Trending Golf: The Luck of the Irish

Plan a golf getaway to the land where good luck never seems to run out.
By Eric N. Hart

While Scotland is credited with inventing the game of golf, Ireland was not far behind in paving its way to becoming a world leader for the sport. Its first golf club, Royal Curragh, opened in 1853; today, more than 400 diverse courses span Ireland and Northern Ireland. Here, we present some of the greatest greens on the Emerald Isle.

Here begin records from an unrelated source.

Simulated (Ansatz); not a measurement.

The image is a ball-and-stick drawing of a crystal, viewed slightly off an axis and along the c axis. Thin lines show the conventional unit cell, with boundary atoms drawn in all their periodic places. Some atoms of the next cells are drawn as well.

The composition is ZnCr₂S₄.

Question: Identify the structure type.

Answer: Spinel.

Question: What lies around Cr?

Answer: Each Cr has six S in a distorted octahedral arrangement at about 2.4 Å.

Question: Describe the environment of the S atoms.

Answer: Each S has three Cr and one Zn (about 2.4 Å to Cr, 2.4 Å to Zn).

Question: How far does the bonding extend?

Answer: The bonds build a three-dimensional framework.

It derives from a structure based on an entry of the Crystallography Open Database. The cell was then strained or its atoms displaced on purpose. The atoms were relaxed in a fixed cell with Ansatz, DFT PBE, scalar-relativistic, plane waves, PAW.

Travelers come to Ireland’s southern region from around the globe to take golf swings, Guinness swigs and pictures of surreal settings like the Wild Atlantic Way, with its enchanting towns strung together by webs of narrow, stone-walled roads and fields of multicolored flowers and grazing sheep.


More than 1 million visitors each year blaze the Wild Atlantic Way to marquee sites like Trump International Golf Links & Hotel in Doonbeg, County Clare, with its world-class spa and five-star lodging options. Golf Digest’s “Best New International Course” was designed by Dr. Martin Hawtree and features ocean views on 16 of its 18 holes.


Arnold Palmer’s legacy lives on at Tralee Golf Club, located in County Kerry on Ireland’s Atlantic coast, 180 miles west of Dublin. Palmer completed the project, which spans rugged cliffs and windswept fields, in 1984, though the Tralee name dates back to 1896. The course is steeped in history with castle ruins dating back to as early as the 12th century.


Designed by local legend Eddie Hackett, Carne’s Championship Course is situated in the far northwest reaches of Ireland overlooking Blacksod Bay and the Atlantic. Though its host town of Belmullet is on the Wild Atlantic Way, the course is 200 miles from Dublin and therefore often mistakenly overlooked by golf groups. Take note and make the drive.


Another 20 miles up the coast from Doonbeg, near the haunting, fog-blanketed Cliffs of Moher, Old Tom Morris (in 1892) and Alister MacKenzie (in 1927) produced the world-renowned Old Course, one of two courses at Lahinch Golf Club (the second is the Castle Course). The Old Course is acclaimed for its sweeping seaside spread, roaming goats and tricked-up signature holes like the blind par-3 “Dell.”


About 20 miles north of Tralee, Ballybunion is one of Ireland’s most prestigious golf clubs, boasting unmatched history and peculiarity. The original course (the Old Course) existed as nine holes from 1893 to 1928. It was redesigned in 1995 by Tom Watson to improve playability between the ocean and the fascinating mid-course cemetery. The more challenging Cashen Course was designed by Robert Trent Jones Sr. in the early ’80s.


Northern Ireland may only make up one-sixth of the island, but it matches the southern portion in both natural and golf splendor. Filming sites for the HBO series Game of Thrones have made the north coast exceedingly popular, with highlights like the 40,000 basalt columns of the Giant’s Causeway and the Carrick-a-Rede Rope Bridge.

Royal County Down

Golf Digest named The Championship Links at Royal County Down, 32 miles south of Belfast, the No. 1 Course in the World. Built by Old Tom Morris in 1889, this 7,200-yard test of wills and skills is set against the ever-shifting, sandy landscape and Mother Nature’s temperamental crosswinds.

Royal Portrush 

The private Royal Portrush Golf Club, 60 miles north of Belfast, was founded in 1888 with two 18-hole courses offering views that span from the nearby Dunluce Castle to the distant Giant’s Causeway. The club’s Dunluce Course was selected to host the prestigious Open Championship in July 2019.